The National Atheist Party voted last week to change its name to the “Secular Party of America.” The decision was ratified by 76 percent of election voters, and followed months of parliamentary procedure and two days of voting.
In a statement online, the self-described “progressive secular political group” explained that the decision will make the party more inclusive, and ultimately more politically viable. The decision has been praised by secular leaders worldwide, with whom the National Atheist Party hopes to “make a worldwide network of secular organizations.”
But before it can move on its supranational initiative, the party may need to focus first on cleaning shop here at home. Founded in 2011 as the “Freethought Party,” the NAP only claims to represent 3,100 people nationwide, and the group has been far less successful than some of its secular rivals, such as the “Secular Coalition for America,” which represents dozens of smaller secular, humanist, and atheist organizations.

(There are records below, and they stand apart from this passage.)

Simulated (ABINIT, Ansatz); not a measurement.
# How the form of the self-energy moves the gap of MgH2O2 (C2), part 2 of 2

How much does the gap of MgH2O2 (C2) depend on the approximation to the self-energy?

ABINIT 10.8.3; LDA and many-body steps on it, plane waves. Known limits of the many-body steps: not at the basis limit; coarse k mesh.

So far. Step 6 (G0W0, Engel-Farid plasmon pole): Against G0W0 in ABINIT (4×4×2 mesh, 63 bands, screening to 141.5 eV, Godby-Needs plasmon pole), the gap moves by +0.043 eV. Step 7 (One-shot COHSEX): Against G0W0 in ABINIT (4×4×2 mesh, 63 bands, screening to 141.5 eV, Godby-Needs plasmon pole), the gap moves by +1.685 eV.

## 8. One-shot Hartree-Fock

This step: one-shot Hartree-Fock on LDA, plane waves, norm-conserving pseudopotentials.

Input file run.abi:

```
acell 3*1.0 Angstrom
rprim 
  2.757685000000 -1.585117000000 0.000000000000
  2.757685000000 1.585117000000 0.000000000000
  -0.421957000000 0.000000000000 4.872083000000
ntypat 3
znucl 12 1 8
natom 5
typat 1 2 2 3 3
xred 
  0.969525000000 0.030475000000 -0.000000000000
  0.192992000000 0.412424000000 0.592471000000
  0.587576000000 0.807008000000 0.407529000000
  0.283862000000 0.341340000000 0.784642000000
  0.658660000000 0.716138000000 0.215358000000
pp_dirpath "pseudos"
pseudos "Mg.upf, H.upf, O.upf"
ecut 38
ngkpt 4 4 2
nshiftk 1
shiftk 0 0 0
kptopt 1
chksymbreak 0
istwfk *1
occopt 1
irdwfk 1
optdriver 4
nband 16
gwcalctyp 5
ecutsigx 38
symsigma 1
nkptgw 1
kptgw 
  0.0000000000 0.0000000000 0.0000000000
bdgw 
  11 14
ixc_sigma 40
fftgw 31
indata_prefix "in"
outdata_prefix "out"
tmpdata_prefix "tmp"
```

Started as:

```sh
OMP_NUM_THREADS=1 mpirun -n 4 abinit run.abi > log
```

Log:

The NAP has also faced significant internal problems. Last year, the party cancelled its annual national convention because of a lack of funding, and in March, president and co-founder Troy Boyle resigned, citing “an increasing lack of cooperation by the Executive Board” — an ironic turn of events for a party whose motto is “From Diversity and Reason, Unity.”
Boyle, who was apparently completing law school and writing a comic-book series while running the party, will now have more time to focus on his “two careers of Law and Comics,” and a new job with the Department of Homeland Security.